In addition to microloans, microfinance institutions may also offer other products, helping individuals with personal aspects of their lives beyond the commercial microloan, such as: 

Home improvement loans for an extra room in their house to be used as a shop, educational loans, paying for e.g., school fees, school uniforms, school books, etc, or solar power loans to buy an off-grid solar power system to provide clean energy for e.g., proper lighting and mobile charging devices.

Theory of Change

Learn more about our view on how the Theory of Change should be applied within Microfinance to test the investment's impact delivery process before providing credits:

Input

Resources provided

Capital

  • Long-term debt

Culture, connections and competence

  • Impact strategy
  • Investment advisory team
  • Business partner input
  • ESG advice and requirements

Activity

Activities to drive outcomes

  • Microfinance Fund lends to Microfinance Institutions (MFIs)
  • MFIs lend to entrepreneurs and micro-, small- and medium-sized enterprises underserved by the traditional financial system

Output

Tangible result of the activity

  • MFI growth and increased funding sources
  • MFI multiplies funding to entrepreneurs
  • MFI expands deposits

Outcome

Positive impact proposition to people and society

  • Entry of new businesses and expansion of existing companies
  • Jobs created and supported
  • Borrowers better able to prepare against risks, manage risks, and recover after unexpected events
  • Market-rate returns for investors

Impact

Impact objective

Microfinance institutions equipped to drive impact outcome beyond investment horizon related to the following themes:

  • Sustainable Planet
  • Healthy People
  • Resilient Society

Input
Activity
Output
Outcome
Impact

Impact Rating Model

In our view, credit investments of a Microfinance strategy should meet the five dimensions of impact:

  • What? Enable access to responsible financial services, both expanding access to unbanked and deepen access for underbanked people. 
  • Who? Benefit underserved individuals and businesses in Emerging & Frontier markets (women, people in rural areas, MSMEs).
  • How much? Reach a large number of clients with financial services that are critical for individual well-being and business growth and - enable investments that can raise incomes, create employment and help build household’s resilience to shocks.
  • Contribution? Amplify impact through favorable terms of funding, local currency financing, and value addition.
  • Risks? Monitor and mitigate risks of negative impact on the environment or on end clients stemming from misaligned practices. 

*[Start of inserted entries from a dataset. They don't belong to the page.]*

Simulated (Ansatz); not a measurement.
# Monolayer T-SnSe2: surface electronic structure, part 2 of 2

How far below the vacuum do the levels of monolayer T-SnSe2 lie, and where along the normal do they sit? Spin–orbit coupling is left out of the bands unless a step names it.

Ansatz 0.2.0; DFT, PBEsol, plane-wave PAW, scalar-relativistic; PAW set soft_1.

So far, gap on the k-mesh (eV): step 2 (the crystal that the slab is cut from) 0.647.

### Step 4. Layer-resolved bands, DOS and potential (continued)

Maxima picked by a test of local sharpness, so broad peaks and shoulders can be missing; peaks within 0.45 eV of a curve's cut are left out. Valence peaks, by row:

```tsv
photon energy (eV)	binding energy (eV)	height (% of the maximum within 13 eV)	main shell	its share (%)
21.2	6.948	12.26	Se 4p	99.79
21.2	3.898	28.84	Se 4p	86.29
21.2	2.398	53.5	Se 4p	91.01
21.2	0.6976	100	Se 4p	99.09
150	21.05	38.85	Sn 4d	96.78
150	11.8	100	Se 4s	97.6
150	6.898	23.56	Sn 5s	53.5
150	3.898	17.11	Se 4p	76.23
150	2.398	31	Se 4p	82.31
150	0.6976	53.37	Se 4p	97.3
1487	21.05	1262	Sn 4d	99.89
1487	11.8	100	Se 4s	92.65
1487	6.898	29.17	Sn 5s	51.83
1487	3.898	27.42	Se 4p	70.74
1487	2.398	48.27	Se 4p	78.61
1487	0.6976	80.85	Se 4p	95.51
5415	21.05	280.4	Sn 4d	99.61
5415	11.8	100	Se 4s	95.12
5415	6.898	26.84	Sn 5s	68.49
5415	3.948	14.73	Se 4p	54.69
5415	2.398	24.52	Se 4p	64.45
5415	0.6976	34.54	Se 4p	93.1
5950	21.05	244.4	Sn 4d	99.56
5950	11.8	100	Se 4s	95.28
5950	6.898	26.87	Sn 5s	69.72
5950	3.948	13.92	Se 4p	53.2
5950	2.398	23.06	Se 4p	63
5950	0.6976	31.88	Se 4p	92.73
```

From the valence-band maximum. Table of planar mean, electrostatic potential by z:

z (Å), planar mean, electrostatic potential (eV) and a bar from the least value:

Managing, measuring and reporting

In our view, impact measurement and management must be integrated throughout an entire investment process, and social and environmental results should be assessed and tracked across an entire investment cycle.

Company-level impact and ESG analysis should be conducted through desktop research, site visits, and discussions with MFI company management. 

This robust impact measurement and management system would enable Trill Impact's Microfinance strategy to select and lend to the MFIs with high potential for impact and to manage social and environmental results. 

Our view on a diversified portfolio

A microfinance investment strategy applying a local currency, unhedged private debt may provide investors with exposure to less traditional countries and currencies, which can offer low correlation to other asset classes and attractive risk-adjusted returns. At the same time, financing in local currency may benefit borrowers by removing the burden of currency risk. 

Model

Regional Allocation

The portfolio construction process should start from a regional perspective. Events like droughts and other weather-related events can impact a whole region or continent negatively, the aim should therefore be to avoid excessive exposure to only one geography.

Model

Country and Currency Allocation

Factors like how well regulated the microfinance market in each country is, how mature the microfinance institutions are and finally, pricing versus risk, must be considered. This step helps envision how an ideal portfolio should be allocated, given country risk, currency risk, and pricing.

Model

Microfinance Institution Assessment

This step includes performing the assessment of the individual microfinance institution, where an analyze of credit worthiness as well as SDG alignment should be carried out, to obtain a full picture of the financial and impact potential of the investees.

Model

The double bottom-line for investors

The end result should provide exposure to a diverse set of microfinance institutions, targeting attractive returns while enabling individuals to build a business, or increase their household disposable income, in parts of the world where needed the most.